The country has started allowing divers to explore a sunken cargo ship off the island of Alonissos, including recreational divers. On land, non-divers will be able to explore the ship that sank sometime around the 5th century B.C., and wasn’t discovered until the early-1990s, using virtual reality. It’s a whole new way to explore history that has been otherwise off-limits to most people.

“It is very impressive. Even I, who have been working for years in underwater archaeology, the first time I dived on this wreck I was truly impressed,” Dimitris Kourkoumelis, the lead archaeologist on the project preparing the site for visitors, told the AP.

While the ship is still being researched — experts still haven’t been able to pinpoint why it sank and nobody can figure out what was held in the 4,000 amphoras the ship was transporting — the site will allow curious divers who might not hold PhDs to explore what ancient ships look like. To see it, divers will need to go 22-28 meters (72-92 feet) below the sea, and the first run of recreational and professional divers already visited the site last weekend.

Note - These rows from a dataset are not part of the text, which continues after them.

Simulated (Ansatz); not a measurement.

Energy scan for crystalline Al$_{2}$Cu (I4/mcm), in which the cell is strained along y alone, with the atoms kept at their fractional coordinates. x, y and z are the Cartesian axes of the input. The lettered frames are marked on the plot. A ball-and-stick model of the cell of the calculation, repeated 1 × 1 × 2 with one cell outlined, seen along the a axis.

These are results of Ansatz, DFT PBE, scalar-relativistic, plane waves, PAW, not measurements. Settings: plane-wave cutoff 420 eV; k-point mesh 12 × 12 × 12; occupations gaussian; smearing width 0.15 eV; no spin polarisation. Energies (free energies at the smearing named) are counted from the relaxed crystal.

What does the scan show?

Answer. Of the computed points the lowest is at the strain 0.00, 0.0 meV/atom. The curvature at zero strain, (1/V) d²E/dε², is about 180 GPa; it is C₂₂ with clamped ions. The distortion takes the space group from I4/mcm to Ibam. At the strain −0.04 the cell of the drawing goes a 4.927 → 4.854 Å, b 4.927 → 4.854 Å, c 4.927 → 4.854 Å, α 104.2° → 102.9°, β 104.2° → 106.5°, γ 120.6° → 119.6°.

Kostas Menemenoglou, a 39-year-old from Greece who was one of the first recreational divers to see the ship, told the AP the experience was, “really like diving into history.”

For those thinking of visiting, Alonissos is considered by some to be one of the most overlooked destinations in Greece. With beautiful beaches, great hiking routes and ferries that take two hours to get back to the mainland, the sunken ship might change its overlooked status.